Sunday, September 18, 2011

Perhaps my yearly birthday meltdown could have waited a week

Every year around my birthday I have a mini freak out. Nothing serious, a cartilage piercing, thoughts of a tattoo, considering Botox. This year I put purple streaks in my hair. It looks cool, I've gotten a bunch of complements this weekend.

Then I remembered I'm renewing my driver's license this week. After living with my last picture for 8 years in which I wad pregnant and had about 4 chins, I will now have purple hair for the next decade on my license. FABU.

Thursday, September 15, 2011

I think I am goingto have to break up with the Cheese Lady

I love the Cheese Lady.  She works at King Soopers in the fancy dancy cheese department.  Whenever she sees me coming she shows me where the bargain blue cheese is, or cuts me a sliver so I can have my favorite cheese and only pay a small amount.  I seriously have a crush on the Cheese Lady.

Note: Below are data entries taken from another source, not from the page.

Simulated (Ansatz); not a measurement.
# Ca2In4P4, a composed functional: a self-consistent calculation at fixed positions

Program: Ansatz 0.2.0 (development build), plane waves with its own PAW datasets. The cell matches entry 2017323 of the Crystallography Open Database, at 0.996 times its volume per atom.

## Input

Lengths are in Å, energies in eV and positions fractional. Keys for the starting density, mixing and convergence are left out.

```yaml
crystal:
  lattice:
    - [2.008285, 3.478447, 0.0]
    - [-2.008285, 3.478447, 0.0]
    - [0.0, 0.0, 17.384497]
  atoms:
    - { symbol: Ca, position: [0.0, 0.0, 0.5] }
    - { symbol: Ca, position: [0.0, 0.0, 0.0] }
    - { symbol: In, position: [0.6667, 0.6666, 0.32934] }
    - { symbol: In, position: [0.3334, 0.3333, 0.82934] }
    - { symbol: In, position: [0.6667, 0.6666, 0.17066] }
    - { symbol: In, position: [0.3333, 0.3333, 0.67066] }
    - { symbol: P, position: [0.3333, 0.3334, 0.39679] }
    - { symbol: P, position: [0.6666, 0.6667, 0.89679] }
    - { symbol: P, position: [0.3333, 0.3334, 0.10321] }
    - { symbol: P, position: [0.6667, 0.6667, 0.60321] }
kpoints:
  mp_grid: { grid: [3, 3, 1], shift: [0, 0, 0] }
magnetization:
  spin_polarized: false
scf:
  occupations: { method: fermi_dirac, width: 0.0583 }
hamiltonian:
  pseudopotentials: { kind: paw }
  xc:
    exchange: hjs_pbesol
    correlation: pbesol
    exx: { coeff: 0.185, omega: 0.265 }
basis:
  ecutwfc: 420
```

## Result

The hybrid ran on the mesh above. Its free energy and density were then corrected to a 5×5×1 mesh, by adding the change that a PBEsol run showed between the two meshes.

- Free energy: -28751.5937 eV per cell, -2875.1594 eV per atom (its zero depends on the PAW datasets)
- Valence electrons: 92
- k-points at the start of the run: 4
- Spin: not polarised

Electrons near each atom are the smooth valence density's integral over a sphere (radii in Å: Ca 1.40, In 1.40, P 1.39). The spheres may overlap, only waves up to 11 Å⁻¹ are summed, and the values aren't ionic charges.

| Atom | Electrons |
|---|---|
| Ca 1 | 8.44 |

Well.  The Cheese Lady done me WRONG yesterday.  In addition to cheese she is also in charge of the olive bar, where you can buy olives, hummus, roasted red peppers, etc.  You can also buy roasted garlic there.  Adrian bought some of said garlic and ate it last night.

Oh my God people.  I thought I was going to DIE.  I'm not sure if it wasn't roasted properly, or if it was the quantity that he ate, but the stench coming off of him last night was making my eyes water.  It was literally coming out of his skin.  Just from breathing there was this green cloud hanging over his head.  I was hiding under the blankets because he kept trying to breathe on me and I couldn't take it.  He had brushed his teeth, but it didn't help, I suggested he gargle with lighter fluid.  Finally he went to the guest room to work and I told him he could only come back if he promised to not exhale. 

About 10 minutes after he left my eyes were still burning and watering and I got up and opened the windows and sprayed some room spray.  Except the garlic was so bad the spray didn't cut it and it ended up smelling like garlic and fake pineapple which is NOT a good combination.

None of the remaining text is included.